Speaking of embedded systems, I have an old board, an offshoot of Zilog Z80 called Rabbit. I think recently Dave from EEVBlog took apart one of his ancient projects and I was floored to see a Rabbit. Talk about a left hook. Assuming this is Hacker News, I suspect someone probably knows what I’m talking about. The language used (called “Dynamic C”) has some unconventional additions, a kind of coroutine mechanism in addition to chaining functions to be called one after another in groups. It’s mostly C otherwise, so I suspect some macro shennanigans with interrupt vector priority for managing this coroutine stuff.

Anyhow, so I’ve got a bunch of .bin files around for it, no C source code, just straight assembly output ready to be flashed. And the text and data segments are often interwoven, each fetch being resolved to data or instruction in real time by the rabbit processor. So I’ve been thinking of sitting down, going through the assembly/processor manual for the board and just writing a board simulator hoping to get it back to source code by blackbox reversing in a sense. I’d have to rummage through JEDEC for the standard used by the EEPROM to figure out what pins it’s using there and the edge triggering sequences. Once I can execute it and see what registers and GPIOs are written when, I can probably figure out the original code path. Not sure if anyone has tips or guides or suggestions here.

Was slightly assuming from the title that this would be something like "you have brought up a new machine with no tooling whatsoever; how do you bootstrap up to an assembler and your first real language?" such as the PDP-11 front panel toggles. But this version is probably more useful.

I got the ebook when it came out, and is relatively nice as ramp up into the world of compiler development.

I really liked how short and concise these chapters are. What took me months of effort has been condensed to these few chapters and It's well worth the read.

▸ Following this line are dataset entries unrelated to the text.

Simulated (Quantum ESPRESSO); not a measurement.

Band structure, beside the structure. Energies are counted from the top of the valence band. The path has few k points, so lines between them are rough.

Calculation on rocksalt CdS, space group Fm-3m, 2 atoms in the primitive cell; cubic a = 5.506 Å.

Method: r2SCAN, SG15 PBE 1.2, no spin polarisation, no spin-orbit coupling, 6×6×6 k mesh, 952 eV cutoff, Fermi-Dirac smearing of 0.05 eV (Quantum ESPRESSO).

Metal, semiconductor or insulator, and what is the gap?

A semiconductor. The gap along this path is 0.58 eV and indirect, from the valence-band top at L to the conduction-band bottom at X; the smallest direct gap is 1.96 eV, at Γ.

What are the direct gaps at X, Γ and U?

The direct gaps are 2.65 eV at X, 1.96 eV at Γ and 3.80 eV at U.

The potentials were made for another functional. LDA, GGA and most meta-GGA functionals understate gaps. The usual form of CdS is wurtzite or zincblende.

Though Why use 32bit instead of 64, why add so much friction for a first time learner.

This is a lot of fun to read, but when I got to the point where I need to run the assembler code in the HELLO WORLD example, I cannot get GAS to work due to being on MacOS on an M2 and not being smart enough to figure out what to install and what magic incantations to run. Does anyone else know? I tried using brew to install a few of the different packages I could find, but couldn't get anything to work properly.

In any case, I find it interesting to write a compiler and do want to continue with this book, so perhaps I'll just write the code on my MacBook and then transfer it to my Windows gaming PC to run it on WSL or something :)

Ctrl-F "bootstrap" zero hits. That seems strange.